Milton then offers his Muse an alternative location, showing that this inspiration is not bound to any single place. If the Muse prefers Sion hill, which is the holy mountain of Jerusalem, or the brook of Siloa that flows near the oracle of God, then Milton is equally happy to invoke its presence there. What matters is not the specific geographical location but the nature of the inspiration, which is divine and holy.
The scope of what Milton is attempting is made very clear in these opening lines. He intends his poem to pursue things unattempted yet in prose or rhyme. No one has ever written an epic on this subject before with this level of theological seriousness and poetic ambition. He intends to fly above even the greatest of classical poetic traditions, represented by the Aonian mount of the Greek Muses. His poem will surpass even Homer and Virgil not merely in literary achievement but in the grandeur and importance of its subject matter, because he is dealing not with the wars of men or the founding of cities but with the very origin of human history and the plan of divine salvation.
The Invocation to the Holy Spirit
The Invocation to the Holy Spirit
Milton's second invocation is even more directly spiritual than the first. He addresses the Spirit specifically, the Holy Spirit of Christian theology, and makes a point of noting something theologically important about this Spirit's nature. The Spirit does not prefer before all else the outward forms of religion, the grand temples built by human hands, the elaborate ceremonies and rituals of formal worship. What the Spirit prefers is the upright heart and pure, the inner life of genuine virtue and sincere devotion. This is a deeply Protestant and deeply personal theological position, characteristic of Milton's religious outlook throughout his life.

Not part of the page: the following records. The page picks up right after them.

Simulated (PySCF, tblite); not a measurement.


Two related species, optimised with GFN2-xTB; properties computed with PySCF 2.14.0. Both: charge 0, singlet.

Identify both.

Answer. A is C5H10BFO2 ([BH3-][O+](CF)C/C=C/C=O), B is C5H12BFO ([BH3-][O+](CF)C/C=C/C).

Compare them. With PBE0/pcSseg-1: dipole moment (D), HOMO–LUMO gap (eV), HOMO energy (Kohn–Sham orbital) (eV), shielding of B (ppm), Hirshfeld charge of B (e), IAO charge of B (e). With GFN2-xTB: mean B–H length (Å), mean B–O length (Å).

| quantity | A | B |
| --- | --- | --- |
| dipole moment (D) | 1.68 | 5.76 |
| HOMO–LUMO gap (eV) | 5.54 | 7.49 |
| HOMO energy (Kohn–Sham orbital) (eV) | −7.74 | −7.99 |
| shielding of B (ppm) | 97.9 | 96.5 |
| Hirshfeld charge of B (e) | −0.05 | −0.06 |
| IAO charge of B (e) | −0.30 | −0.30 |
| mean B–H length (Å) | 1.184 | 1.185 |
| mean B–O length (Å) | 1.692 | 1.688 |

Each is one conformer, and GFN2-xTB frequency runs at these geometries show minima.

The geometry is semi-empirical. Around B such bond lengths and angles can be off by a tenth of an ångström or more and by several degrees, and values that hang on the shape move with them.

Milton then asks the Spirit for three things. First, he asks to be instructed, because the Spirit was present from the very beginning and witnessed everything that Milton is about to describe. Second, he asks to have his darkness illuminated, recognizing that as a human being and a fallen creature he is himself subject to the very darkness that his poem explores. Third, he asks to have what is low in him raised and supported, acknowledging his own weakness and insufficiency for the task he has undertaken.
The purpose of all this assistance is stated with magnificent clarity. Milton wants to rise to the height of his great argument. He wants to assert Eternal Providence, meaning he wants to demonstrate and defend the truth that God's plan for creation and for humanity is eternally wise and good, even in the face of all the suffering and evil that exists in the world. And most famously of all, he wants to justify the ways of God to men. This phrase is one of the most famous in all of English literature, and it states the central theological and philosophical project of the entire poem. Milton is not simply telling a story. He is making an argument. He is defending God's actions and decisions against all possible objections, showing that what happened in the garden and what followed from it was not arbitrary cruelty or negligence on God's part but part of a wise and providential design that ultimately works toward the good of all humanity.